Onitsuka Tiger Has Entered The Perfume Market
The Japanese shoe house has launched four new scents
Often times, sneaker brands launching perfumes is usually where taste goes to die. Yeah, you’ve seen them – loud bottles, scents that belong in the room freshener category or smell like a duty free aisle at 2 a.m.
So, of course, when Onitsuka Tiger announced its foraying into the perfume business, we pay attention.

First things first.
Onitsuka Tiger isn’t some overnight hype factory — it’s old enough to be your dad’s dad’s sneaker. Founded in Kobe in 1949 by Kihachiro Onitsuka with the earnest idea that sports can change lives, it initially made basketball shoes long before “athleisure” had a name. It wound up shaping a whole chunk of modern sneaker culture, so much so that the company evolved into ASICS in the late ’70s and the Tiger label drifted into heritage territory.
But here’s where it gets cinematic: the model that really made the brand wasn’t a new tech runner or a collab with some buzzy influencer. It was the Mexico 66. Released ahead of the 1968 Olympics, it featured those now-iconic tiger stripes — a design that transcended athletic utilitarianism and seeped into pop culture after Bruce Lee wore a lookalike in Game of Death, then Uma Thurman gave it cult credibility in Kill Bill.
In India, the story is similar: the sneaker culture that once swung between Nike and Adidas has been broadening over the last few years. Onitsuka Tiger opened its first standalone stores in key cities years ago, planting the flag for people who want different in the oversaturated sneaker market.
Trainers are moving away from chunky, logo-drunk designs and back toward timeless classics. Industry trend reports for 2025 flagged Onitsuka Tiger’s retro silhouettes alongside other comfort-meets-design staples as officially in.
And even more so, over the last few years, the brand has been inching away from “cool sneaker brand” into something closer to a fashion house: Paris runway shows, architectural flagships, a Matthew Williams-era Givenchy collaboration. The brand has been rewriting itself as a lifestyle label.

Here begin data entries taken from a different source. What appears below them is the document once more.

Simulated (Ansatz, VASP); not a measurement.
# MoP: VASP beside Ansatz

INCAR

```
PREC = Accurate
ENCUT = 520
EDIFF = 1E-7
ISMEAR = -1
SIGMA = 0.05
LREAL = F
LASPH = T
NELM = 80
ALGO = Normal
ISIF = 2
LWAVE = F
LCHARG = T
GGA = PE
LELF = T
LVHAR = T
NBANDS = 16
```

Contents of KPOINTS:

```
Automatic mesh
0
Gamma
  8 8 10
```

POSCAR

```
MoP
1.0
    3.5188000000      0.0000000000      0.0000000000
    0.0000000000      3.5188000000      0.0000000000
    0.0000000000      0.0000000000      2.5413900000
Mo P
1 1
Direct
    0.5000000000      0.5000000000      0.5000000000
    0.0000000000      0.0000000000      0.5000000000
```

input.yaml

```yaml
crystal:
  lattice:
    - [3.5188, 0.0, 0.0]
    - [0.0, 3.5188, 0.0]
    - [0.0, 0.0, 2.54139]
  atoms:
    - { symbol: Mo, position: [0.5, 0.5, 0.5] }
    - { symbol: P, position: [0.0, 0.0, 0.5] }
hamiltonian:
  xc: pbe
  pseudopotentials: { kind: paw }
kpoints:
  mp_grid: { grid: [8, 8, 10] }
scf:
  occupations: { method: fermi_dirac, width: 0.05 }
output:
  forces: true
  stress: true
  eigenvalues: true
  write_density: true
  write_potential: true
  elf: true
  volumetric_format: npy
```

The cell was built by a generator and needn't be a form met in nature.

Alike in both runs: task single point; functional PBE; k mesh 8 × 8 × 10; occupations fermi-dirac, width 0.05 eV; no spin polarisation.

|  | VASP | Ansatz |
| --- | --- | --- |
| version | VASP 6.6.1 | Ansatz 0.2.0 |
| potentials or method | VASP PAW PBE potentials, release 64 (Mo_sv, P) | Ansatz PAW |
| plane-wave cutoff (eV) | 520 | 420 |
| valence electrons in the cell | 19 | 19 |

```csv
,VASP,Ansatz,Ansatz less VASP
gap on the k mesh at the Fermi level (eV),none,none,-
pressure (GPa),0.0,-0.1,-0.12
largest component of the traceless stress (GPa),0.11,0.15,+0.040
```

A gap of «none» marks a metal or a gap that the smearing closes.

So maybe, that quiet confidence is exactly why, decades after its birth, it’s not just surviving but thriving — and now sniffing around fragrance.
The brand has launched four Eau de Parfums, all developed in-house and produced in Grasse, France. And there are four scents.
“One” opens green and crisp—mint, citrus, white florals—before grounding itself in leather and woods. Two is introverted: soft citrus, incense, musk, sandalwood. Three is warm and textured—orange, violet, spice, smoky woods. And finally, four starts sharp with peppermint and bergamot, cuts through nutmeg and absinthe, and settles into vanilla and vetiver: fresh and spicy.
All four come in 100 ml bottles and are crafted in Grasse, with the brand even documenting the factory process.
But the real question isn’t whether these scents are “good.” Plenty of luxury perfumes are technically excellent and still vanish into the beige blur of airport duty-free. The question is whether Onitsuka can do in fragrance what it did in footwear.
Will these perfumes become the Mexico 66 of scent? Or will they slip politely into the long line of fashion houses trying to foray into something they shouldn’t have?
Well, as they say, only time will tell.